Ok. So I should have paid attention earlier here, as I am fundamentally confused -- why is this patch providing its own (de)serializers via AnnotationIntrospector? I assume it is necessary due to representation being something java8 module package would not easily be able to read from?

Problem for me is that this is pretty much against the design of jackson streaming API, databind.

So I'll have to think about this, and consider if there would be other ways to achieve design in which format layer, with schema information, would be able to represent content in a way that does work.

One immediate thought is that streaming api does have JsonToken.VALUE_EMBEDDED_OBJECT, exposing which does allow means to expose decoded values, and that standard deserializers can (and often do) make use of (and if not, is easy enough to extend). On writer-side there is just JsonGenerator.writeEmbeddedObject(), which could work for direct use but less so via databind, so that might be bigger challenge.

Anyway. I'll start thinking about this bit more, and hope to read it through with more thought. Avro module is already quite special case (but not as much of a mess as say XML format is :) ), but I want there to be some balancing act to try to avoid full-scale reimplementation of Java 8 date/time functionality.

jcustenborder commented 5 years ago

First off I really appreciate you take the time to look into this. This is a large patch so reviewing takes time. Something none of us tend to have.

Ok. So I should have paid attention earlier here, as I am fundamentally confused -- why is this patch providing its own (de)serializers via AnnotationIntrospector? I assume it is necessary due to representation being something java8 module package would not easily be able to read from?

I went down this path because some of the time formats support different resolutions. For example the logical type Timestamp has timestamp-millis and timestamp-micros to switch between millisecond and microsecond resolution. I added the module avro-java8 to allow java.time to be utilized under java8. I based this decision on jackson-modules-java8.

Problem for me is that this is pretty much against the design of jackson streaming API, databind.

To quote a buddy of mine, that's not optimal.

So I'll have to think about this, and consider if there would be other ways to achieve design in which format layer, with schema information, would be able to represent content in a way that does work.

One immediate thought is that streaming api does have JsonToken.VALUE_EMBEDDED_OBJECT, exposing which does allow means to expose decoded values, and that standard deserializers can (and often do) make use of (and if not, is easy enough to extend). On writer-side there is just JsonGenerator.writeEmbeddedObject(), which could work for direct use but less so via databind, so that might be bigger challenge.
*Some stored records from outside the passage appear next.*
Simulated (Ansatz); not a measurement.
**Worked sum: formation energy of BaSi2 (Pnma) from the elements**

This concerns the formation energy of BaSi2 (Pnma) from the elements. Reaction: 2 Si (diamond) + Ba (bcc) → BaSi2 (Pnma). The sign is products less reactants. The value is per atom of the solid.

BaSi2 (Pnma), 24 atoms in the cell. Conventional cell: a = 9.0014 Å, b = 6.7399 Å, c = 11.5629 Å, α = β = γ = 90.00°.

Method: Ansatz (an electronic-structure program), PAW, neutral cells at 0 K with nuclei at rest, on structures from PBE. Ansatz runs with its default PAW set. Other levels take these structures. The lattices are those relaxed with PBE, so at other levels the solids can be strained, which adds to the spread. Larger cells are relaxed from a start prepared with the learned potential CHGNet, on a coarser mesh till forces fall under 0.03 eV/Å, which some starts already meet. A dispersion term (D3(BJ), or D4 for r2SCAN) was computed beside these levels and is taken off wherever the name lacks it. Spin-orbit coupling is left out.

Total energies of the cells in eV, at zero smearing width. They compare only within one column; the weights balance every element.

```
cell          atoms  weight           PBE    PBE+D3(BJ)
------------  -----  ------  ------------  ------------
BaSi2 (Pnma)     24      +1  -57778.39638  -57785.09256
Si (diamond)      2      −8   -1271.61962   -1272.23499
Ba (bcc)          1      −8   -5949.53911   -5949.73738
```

I'm open to whatever suggestions you have, but would need some direction here.

Anyway. I'll start thinking about this bit more, and hope to read it through with more thought. Avro module is already quite special case (but not as much of a mess as say XML format is :) ), but I want there to be some balancing act to try to avoid full-scale reimplementation of Java 8 date/time functionality.

My only concern here is the logical types Time and Timestamp value millisecond and microsecond resolutions. I would need some pointers on how to handle this.

cowtowncoder commented 5 years ago

@jcustenborder Yes, fair point: it's not enough to suggest that approach seems less-than-optimal (if this was easy to do, it'd have been done etc etc), but to figure out best possible approach that gives value we want. And it is also true that Jackson is missing such intermediate layer that could help streaming layer give/take logical type indicators, so it would not be only up to databind.

In fact, CBOR backend has very similar need to allow type hints -- and come to think of that YAML, too!

So... I'll have to think about this some more. One additional thing worth reiterating is that adding one or two methods in JsonParser / JsonGenerator is fine, if that helps. So just as initial thought exercise... what if, in addition to (polymorphic) Type Id, and Object Id, that are exposed by streaming layer, there would be similar "logical type", to be exposed (as well as a way to check if backend provides such hints)?

But as to concreate steps: I would try to work on reader side, expose scalar (date/time) values as VALUE_EMBEDDED_OBJECT, and try to move things piece by piece.

cowtowncoder commented 5 years ago

Oh. And I think I also managed to miss the starting point here... so scratch most of my suggestions.

So just to make sure before trying to suggest anything else: goal here is to improve generation of Avro Schemas, from (possibly annotated) POJOs? If so, approach makes more sense, particularly as schema generation callbacks are based on serializers.

jcustenborder commented 5 years ago

The goal for this PR was to provide support for Avro Logical Types. Being able to map java types to the following logical types when annotated properly.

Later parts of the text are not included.